When a government introduces a measure that will be expensive and which the evidence indicates will not work in the way that the government says it will, it is reasonable to ask is there another agenda.
In the previous attempt to introduce the Welfare Reform Bill Minister Porter said, “The community has a right to expect that taxpayer-funded welfare payments are not being used to fund drug and alcohol addiction.”
A similar sentiment has been expressed by Minister Ruston who said, “Taxpayers expect the government to ensure their money is being spent responsibly and that welfare recipients are using it to put food on the table, send the kids to school and pay the bills rather than on drugs.”
These views imply that all those on income support are illicit drug users and not making responsible decisions. In fact, an increase in Newstart will alleviate many from poverty, particularly single parents.

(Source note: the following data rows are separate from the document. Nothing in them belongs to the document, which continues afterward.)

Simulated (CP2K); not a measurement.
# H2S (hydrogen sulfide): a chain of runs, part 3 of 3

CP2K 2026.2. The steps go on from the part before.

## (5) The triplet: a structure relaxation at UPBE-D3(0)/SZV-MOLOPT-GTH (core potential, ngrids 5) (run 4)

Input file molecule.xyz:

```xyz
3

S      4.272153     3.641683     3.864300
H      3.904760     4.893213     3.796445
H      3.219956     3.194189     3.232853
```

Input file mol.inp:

This Government has consistently and repeatedly tried to cut and restrict income support payments. The St Vincent de Paul Society, along with other welfare and health peak organisations have consistently opposed those cuts. This so-called trial is simply another attempt to restrict payments, whilst harassing the people who need them.
It also appears to be part of a wider agenda to blame people receiving income support for not being able to find work. This puts the blame for unemployment on those who are the victims of a system that is not currently producing enough paid jobs for everyone. Rather than blaming unemployed people, governments need to be working with the community and the unemployed to create more paid work and more real pathways to employment.